Monday, Jul. 19, 1948
The Pallbearers Wore Pink
After 56 years the Italian Socialist Party had returned to its birthplace, Genoa's 16th Century Palazzo Ducale. Its drafty corridors bore the scent of political decay. Had Italian Socialism, corrupted by its alliance with the Communists, come home to die? Its leaders said not--but their expostulations carried little conviction, even to one another. Last week, the evidence of death was strong enough to warrant interment.

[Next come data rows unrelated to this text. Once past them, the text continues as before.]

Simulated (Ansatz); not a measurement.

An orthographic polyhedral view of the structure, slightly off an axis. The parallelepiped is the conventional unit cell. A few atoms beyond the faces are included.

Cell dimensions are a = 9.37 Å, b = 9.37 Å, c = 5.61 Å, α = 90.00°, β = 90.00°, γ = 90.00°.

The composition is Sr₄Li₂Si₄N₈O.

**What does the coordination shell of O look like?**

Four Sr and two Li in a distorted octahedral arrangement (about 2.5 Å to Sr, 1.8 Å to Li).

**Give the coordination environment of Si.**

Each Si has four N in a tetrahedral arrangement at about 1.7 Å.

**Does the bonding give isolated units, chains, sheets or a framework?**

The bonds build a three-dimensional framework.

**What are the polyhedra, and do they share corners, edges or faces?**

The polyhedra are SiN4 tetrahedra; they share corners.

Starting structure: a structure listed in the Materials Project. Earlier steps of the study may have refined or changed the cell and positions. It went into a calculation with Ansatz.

"To Discover Our Soul." Against their democratic and humanitarian convictions, the majority of the party had followed cynical Pietro Nenni into a common front with the Communists. Only thus, they argued, could Socialism attain victory. In this bargain the party lost its soul and never collected its price. It was defeated roundly in the April elections. What to do now? Repudiate the Red alliance? Stick to it and shake off the moderate Socialists?
The marble walls of the great Council Hall were red and the draperies in back of the platform were red, and militantly red were the old Socialist hymns blared forth by the phonograph. But the mood of the delegates was a pale pink like the carnations in many of their buttonholes.
Cried little (5 ft.) Right-Wing Leader Giuseppe Romka: "We have become just the boot cleaners of the Commtinists who --if the truth were known--are highly amused with our efforts to discover our soul." A voice from a back row broke in: "Not one soul, but three."
And so it was. The three groups into which the convention broke were Romita's anti-Communists (27%), Nenni's proCommunists (31%), and an aimless, sullen middle-of-the-road group which wanted to avoid the unavoidable decision (42%). The middle-of-the-roaders won, but not before the pro-Communist party secretary, bearded, slate-eyed Lelio Basso, had told them off.
Basso, whose spiritual home is Communism, pointed with approval to Soviet satellites in Eastern Europe and said the majority of the Italian Socialist leaders were engaged in "a hybrid, inconsequential, incongruous attempt to preserve or gain personal positions."
As if lashed, the dreary assemblage awoke with screams of wounded pride. Imprecations rattled about the hall like hailstones. Angry old men glared and shook their fists at Basso, who stood slender, confident and amused behind the speaker's desk. A ruddy, portly old Socialist waddled up to the rostrum, his pince-nez and a finger wagging together. Cried he: "You are a clever fellow, Basso, and a good orator, but you have used us like doormats." Mopping his face with a silk handkerchief, Basso surveyed the old gentleman, then shrugged and turned away. The Socialist Party might be dead, but Basso knew where his course lay.
"Utterly Lost." In the front row a little man with trembling lips moaned: "Why have we done this to ourselves? We are lost--utterly lost."
As if to symbolize its political death, the party elected as secretary a man who, through no fault of his own, had not had much of a life. Alberto lacometti joined the Socialists in his student days and the Fascists kicked him out of Italy in 1926, when he was 24. In France he got a job as head gardener at the lush Moulin Bicherel roadhouse. The sight of the idle rich disporting themselves disgusted him and he quit. France kicked him out and he got a job addressing envelopes in Brussels. The Germans chased him for a year, caught him, gave him to Mussolini, who imprisoned him. In his years as an exile lacometti once had a job as a traveling salesman. He says: "I didn't effect a single sale in three months, and came near starving."
Now he has the job of reselling the Socialist Party. He seems to have no ideas of how to start, and the left-wingers complicated his task last week by electing Nenni as the leader of the party group in the Italian Assembly.
From Paris last week came evidence of other Socialist concern with the evidences of death. The Associated Press reported that Socialist Dr. Jean Huet had told the General Council of the Seine Department that as many as 8,000 persons might be buried alive by mistake every year. "He recommended on behalf of the Socialist Party," said the A.P., "that more modern methods of determining death be required."